Hi, i’m using jetson orin nano development kit to enable and test CSI to HDMI(Toshiba chip). Hence trying to include TC35843 driver in my kernel which is disabled by default in the tegra_defconfig. I did the following:
make ARCH=arm64 tegra_defconfig menuconfig
Enabled the driver
make ARCH=arm64 CROSS_COMPILE=$(CROSS_COMPILE_PATH)
The build goes through fine. I flashed the image with the flash script.
./flash.sh jetson-orin-nano-devkit mmcblk1p1
Flashing went through fine but the kernel doesnt boot.
I tried editing the boot order in extlinux.conf and placed my own kernel image in the boot directory. Still the kernel doesnt boot, neither does it revert to the working kernel.
Do Image.bak first then swap out the new kernel and reboot to see if the kernel actually does run.
We are building working kernels however their flash instructions are omitting critical details or just don’t function.
So much of the content in the manual is missing detail and clarity, it is beginning to look like intentional omissions. I post on here and only get bits and pieces, no one is posting a real working solution. Thought old age was getting the best of me, however reading so many posts by others here and other sites it might not be old age getting the best of me.

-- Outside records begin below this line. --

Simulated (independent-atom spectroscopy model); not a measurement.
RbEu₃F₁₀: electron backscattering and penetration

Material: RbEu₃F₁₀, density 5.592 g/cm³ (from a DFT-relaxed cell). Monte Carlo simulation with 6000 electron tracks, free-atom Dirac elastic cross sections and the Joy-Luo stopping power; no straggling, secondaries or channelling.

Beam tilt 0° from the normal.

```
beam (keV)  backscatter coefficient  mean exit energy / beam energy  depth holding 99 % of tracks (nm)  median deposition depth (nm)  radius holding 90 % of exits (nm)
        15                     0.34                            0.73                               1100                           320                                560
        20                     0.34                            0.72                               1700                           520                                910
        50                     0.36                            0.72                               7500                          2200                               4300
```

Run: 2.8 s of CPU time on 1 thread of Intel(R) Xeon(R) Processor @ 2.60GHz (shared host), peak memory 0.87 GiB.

I tried flashing with nvsdkmanager_flash.sh . It flashed successfully and also the logs on the serial console didn’t show any panic. The console showed some license agreement and asked to finish jetson initialization but then i couldn’t control or input anything in the console.
On the display no screen, all blank.
you don’t need to re-flash if you’re going to apply kernel change.
you may copy Image to your target to overwrite the binary file under… /boot/Image, performing a warm-reboot $ sudo reboot to have changes take effect.
please refer to developer guide, Skipping oem-config to creates a default user.